Note that I said "the problem of the debate" and not "the problem with health care reform." The difference is important. Frankly, I am not expert enough to solve the health care problem. But I have some pretty clear ideas on the debate.

First, as has often been noted and was repeated by Ron Brownstein on This Week with George Stephanopoulos (without George) this morning, the Obama administration learned the wrong lesson from the defeat of health care during the Clinton administration. In 1993, President Clinton and Hillary put a complete package before the Congress; they and their package became an easy target -- and they lost.

The Obama team vowed not to make that mistake, allowing the various congressional committees to work on their own bills, hoping to reconcile differences in conference. The problem with that strategy is that the Administration has not provided the public, hungry for health care reform, with a specific bill behind which to coalesce. The opposition has taken advantage of the lack of one bill to target one section of one bill and another, in another. The result has been that the majority favoring health care reform has been transformed into a majority against the Obama approach.

Second, the Obama team lost control not only of the message but also of how it has been delivered. The volume has been turned on "high" but both sides. Evan Tracey, COO of the Campaign Media Analysis Group, a non-partisan enterprise that tracks television ad buys, reports that proponents and opponents of health care reform have spent nearly $60 million already, more than at this time on any other issue. Sarah Palin has moved the debate with a blatant lie, that the bill will create "death panels," but that lie -- probably the most egregious of the debate -- does not stand alone. Democrats have inflated what the bill will do and underestimated its cost. And the President bears some of the blame for those exaggerations. Liberal Democratic groups have attacked Democratic moderates who have counseled moderation in the proposal -- and the White House was slow to clamp down on them.

Third, both sides have sought to turn this into a battle defining success or failure of the Obama administration. South Carolina's Republican Senator Jim DeMint wants this to be "Obama's Waterloo." President Clinton has rallied Democratic forces, saying his experience, referring the GOP gains in 1994, taught what can happen if the Democrats lose on a key promised initiative and embolden the opposition.
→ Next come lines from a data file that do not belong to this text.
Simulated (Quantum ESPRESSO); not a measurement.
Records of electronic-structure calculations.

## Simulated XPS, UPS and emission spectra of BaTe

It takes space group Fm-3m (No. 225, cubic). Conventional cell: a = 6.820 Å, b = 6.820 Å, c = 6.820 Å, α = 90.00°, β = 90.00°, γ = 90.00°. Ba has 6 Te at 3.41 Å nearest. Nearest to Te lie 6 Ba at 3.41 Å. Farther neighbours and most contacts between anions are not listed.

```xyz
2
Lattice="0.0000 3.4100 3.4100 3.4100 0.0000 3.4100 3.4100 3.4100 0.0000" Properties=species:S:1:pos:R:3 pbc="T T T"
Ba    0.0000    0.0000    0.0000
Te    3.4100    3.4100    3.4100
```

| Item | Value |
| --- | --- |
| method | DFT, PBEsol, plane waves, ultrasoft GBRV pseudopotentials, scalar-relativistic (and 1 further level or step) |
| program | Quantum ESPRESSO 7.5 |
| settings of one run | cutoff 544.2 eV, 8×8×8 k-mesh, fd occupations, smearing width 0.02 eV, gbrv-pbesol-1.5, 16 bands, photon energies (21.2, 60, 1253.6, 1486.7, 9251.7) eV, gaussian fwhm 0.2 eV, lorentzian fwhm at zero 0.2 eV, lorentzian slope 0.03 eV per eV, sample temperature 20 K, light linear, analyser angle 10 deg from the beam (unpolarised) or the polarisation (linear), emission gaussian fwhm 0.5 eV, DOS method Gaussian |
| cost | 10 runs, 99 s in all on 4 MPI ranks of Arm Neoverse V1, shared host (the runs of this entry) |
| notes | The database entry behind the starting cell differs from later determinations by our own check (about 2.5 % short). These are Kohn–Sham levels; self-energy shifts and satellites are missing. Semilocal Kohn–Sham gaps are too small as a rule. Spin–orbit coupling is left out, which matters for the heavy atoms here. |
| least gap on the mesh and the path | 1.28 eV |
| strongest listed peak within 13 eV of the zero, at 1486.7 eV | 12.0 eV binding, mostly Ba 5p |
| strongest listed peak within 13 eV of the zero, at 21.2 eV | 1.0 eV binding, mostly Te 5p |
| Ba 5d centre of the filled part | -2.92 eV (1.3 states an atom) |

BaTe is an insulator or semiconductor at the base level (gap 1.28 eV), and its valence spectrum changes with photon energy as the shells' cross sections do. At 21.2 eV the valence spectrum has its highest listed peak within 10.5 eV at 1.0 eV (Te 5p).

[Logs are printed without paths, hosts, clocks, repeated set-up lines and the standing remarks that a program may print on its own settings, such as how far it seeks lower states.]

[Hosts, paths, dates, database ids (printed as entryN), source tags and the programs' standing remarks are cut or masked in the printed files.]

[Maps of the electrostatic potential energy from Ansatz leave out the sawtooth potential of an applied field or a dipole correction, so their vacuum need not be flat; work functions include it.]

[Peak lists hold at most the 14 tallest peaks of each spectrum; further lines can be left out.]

Is the opportunity for needed health care reform lost? Perhaps not. The Obama administration needs to recall why he appealed to so many people early in the presidential campaign. Skeptics were not won over just by his rhetoric and certainly not by his promises. The key factor was his desire to change the tone of the debate. The President's op-ed in the New York Times and his tone at this week's town hall meetings are steps in cooling the debate, in looking for solutions not victories.

The next steps will be to continue working with moderates, particularly those in the Senate, who are looking for proximate solutions, for win-wins, not win-losses. In a recent column, David Shribman of the Pittsburgh Post-Gazette referred to Maine's Olympia Snowe, who is right at the center of the efforts to find a bi-partisan compromise, as a combination of two of her predecessors, Margaret Chase Smith and Ed Muskie. Snowe is smart, understanding both the interplay of personalities and the power of numbers. Obama and his team need to look to congressional leaders like Snowe, on both sides of the aisle, if they are to succeed.

Finally, as David Brooks has commented in a number of different venues, major social policy cannot be accomplished on a partisan basis. The Democrats might have the votes to force through a health care reform bill. They would be making a huge mistake to do so without significant Republican support -- and most importantly, without widespread support for a specific package among the electorate. They do not have to win over the Jim DeMints of this world -- but they do need to capture the moderate center.

We are in the dog days of August. Even those areas of the country for whom summer has been an illusion are now sweltering in 90 degree heat. Washington is, of course, unbearable. Congress is out of session. The President is about to go on a vacation. Good for him -- and good for all of us. Let's take ten days off from this heated debate, let tempers cool, and see if it can be approached afresh come September.

L. Sandy Maisel is director of the Goldfarb Center for Public Affairs and Civic Engagement at Colby College.